Underground Mine


Mine, Underground

 

(in Russian, shakhta), a mining enterprise that extracts minerals by underground methods and ships them to a consumer or an ore-enrichment plant. An underground mine includes both surface structures—for example, headframes, headhouses, and storehouses—and all the underground mining excavations that are used to work a deposit within a mine area. Such a mine is a mechanized and automated enterprise equipped with efficient machinery and devices for the extraction and hauling of minerals, for the sinking of mining excavations, for the removal of mine water, and for ventilation. Underground mines that work large deposits have lives of 50–70 or more years.

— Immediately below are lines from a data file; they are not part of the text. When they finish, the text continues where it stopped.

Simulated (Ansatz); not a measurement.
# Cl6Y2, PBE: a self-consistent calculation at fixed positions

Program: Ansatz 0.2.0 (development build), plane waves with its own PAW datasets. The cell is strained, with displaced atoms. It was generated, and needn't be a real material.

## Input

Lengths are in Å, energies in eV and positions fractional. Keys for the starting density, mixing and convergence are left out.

The largest underground coal mine in the USSR is the Raspadskaia Mine, which is in the Kuznetsk Coal Basin and has a projected eventual output of more than 7 million tons a year. The largest underground iron mine in the USSR is the Gigant Mine, which is in Krivoi Rog and has a projected eventual output of 12 million tons a year. The deepest underground mine in the USSR is the Academician A. A. Skochinskii Mine, which is in the Donets Coal Basin and is 1.2 km deep.

The deepest underground mines in the world are gold, silver, and diamond mines; they are 4–4.5 km deep. They include the Champion Reef gold mines in India and the Witwatersrand gold mines in the Republic of South Africa.